The years between 1990 and 1994 that Mr. Earle essentially lost to heroin and crack cocaine constituted a “vacation in the ghetto,” as he has described it, during which he gradually abandoned writing, recording and even playing. That unproductive period has instilled a ferocious work ethic in him. “Townes” is the ninth studio album he has released since he sobered up and got out of jail in late 1994. He has also published a collection of short stories, written and produced a play, performed hundreds of shows, produced albums by other artists and become an outspoken political activist.

He’s now finishing a novel called “I’ll Never Get Out of This World Alive,” which is loosely based on the life of Hank Williams. The urge to complete that book, which he has intermittently been working on for eight years, led indirectly to the “Townes” project. “I’ve talked about doing it for a long time,” he said about recording an album of Van Zandt’s material, “and since I didn’t have to write the songs, I thought I could make this record, turn it in and then finish the book.”

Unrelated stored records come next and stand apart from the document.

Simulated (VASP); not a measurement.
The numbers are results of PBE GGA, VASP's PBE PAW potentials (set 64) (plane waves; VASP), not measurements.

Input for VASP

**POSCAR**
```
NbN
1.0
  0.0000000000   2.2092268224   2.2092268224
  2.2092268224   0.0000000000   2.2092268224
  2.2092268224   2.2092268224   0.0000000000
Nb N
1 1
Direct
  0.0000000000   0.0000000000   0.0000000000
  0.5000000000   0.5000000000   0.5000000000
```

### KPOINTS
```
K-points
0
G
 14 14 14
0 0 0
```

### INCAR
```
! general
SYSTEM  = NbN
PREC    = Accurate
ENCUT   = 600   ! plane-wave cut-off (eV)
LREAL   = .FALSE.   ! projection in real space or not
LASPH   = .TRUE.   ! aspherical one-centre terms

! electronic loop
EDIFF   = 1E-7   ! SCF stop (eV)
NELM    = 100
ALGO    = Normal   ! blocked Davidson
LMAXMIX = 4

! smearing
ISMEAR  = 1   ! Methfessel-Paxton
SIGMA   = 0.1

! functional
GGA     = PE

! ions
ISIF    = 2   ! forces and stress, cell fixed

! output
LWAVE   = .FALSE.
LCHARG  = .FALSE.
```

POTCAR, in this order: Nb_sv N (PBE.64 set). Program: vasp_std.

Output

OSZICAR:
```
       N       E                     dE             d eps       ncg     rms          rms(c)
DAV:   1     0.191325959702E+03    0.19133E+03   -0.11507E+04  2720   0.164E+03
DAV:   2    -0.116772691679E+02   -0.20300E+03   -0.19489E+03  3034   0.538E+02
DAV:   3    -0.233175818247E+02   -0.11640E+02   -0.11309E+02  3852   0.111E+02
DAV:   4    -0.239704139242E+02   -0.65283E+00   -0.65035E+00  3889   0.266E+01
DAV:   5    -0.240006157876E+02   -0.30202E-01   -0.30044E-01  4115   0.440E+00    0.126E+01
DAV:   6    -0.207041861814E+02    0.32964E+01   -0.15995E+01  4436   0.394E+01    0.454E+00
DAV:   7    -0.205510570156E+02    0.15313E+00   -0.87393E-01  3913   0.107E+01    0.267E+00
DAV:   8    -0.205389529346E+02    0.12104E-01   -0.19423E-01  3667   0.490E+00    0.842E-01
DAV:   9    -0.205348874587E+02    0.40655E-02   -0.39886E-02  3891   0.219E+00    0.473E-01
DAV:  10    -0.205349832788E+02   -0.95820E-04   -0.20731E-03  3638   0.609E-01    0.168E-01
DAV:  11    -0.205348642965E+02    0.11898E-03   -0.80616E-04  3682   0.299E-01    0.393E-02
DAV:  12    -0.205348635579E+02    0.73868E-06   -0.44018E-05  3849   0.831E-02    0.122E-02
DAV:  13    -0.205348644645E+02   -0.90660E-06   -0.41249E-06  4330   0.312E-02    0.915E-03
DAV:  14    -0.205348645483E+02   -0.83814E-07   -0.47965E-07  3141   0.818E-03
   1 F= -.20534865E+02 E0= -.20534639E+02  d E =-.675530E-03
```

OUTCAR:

The duality of that motivation — expediency partnering neatly with heartfelt desire — suggests some of the complexity of Mr. Earle’s relationship with Van Zandt. Mr. Earle, who was raised in Texas, moved to Nashville and now primarily lives in Greenwich Village, first met Van Zandt in the early 1970s. At the time Van Zandt was the leading light on a Texas music scene that floated between Austin and Houston on a sea of alcohol, drugs and artistic conviction. Now 54, Mr. Earle was a teenager at the time, and Van Zandt was roughly a decade older. Mr. Earle was a well-read high school dropout who believed that in the wake of the Beatles and Bob Dylan it was possible to create songs that might be “literature that you can consume while driving in your car,” as he said at a recent event. Van Zandt’s hard-bitten, eloquent songs lived up to that standard and he was near at hand.

“I met him at his absolute peak artistically,” Mr. Earle recalled. “He had a really horrible reputation because of his behavior, but I also knew that he had made a decision to write songs at a certain level, that how good the songs were was primarily important to him. I committed to making art whether I ever got rich or not by Townes’s example.”

To all but a handful of his closest friends Van Zandt was a remote, elusive figure, apt to disappear and turn up with equal unpredictability. As mentor to Mr. Earle he was hardly a steady, guiding hand, and he was much too stoic to dispense sage advice about songwriting or anything else. The premise of their relationship was something like, if I didn’t think you were good enough to do it yourself, you wouldn’t be here. He did, however, recommend that Mr. Earle always put the top back on the bottle so that the alcohol wouldn’t spill when it inevitably got kicked over and, when injecting drugs, to use clean needles every time.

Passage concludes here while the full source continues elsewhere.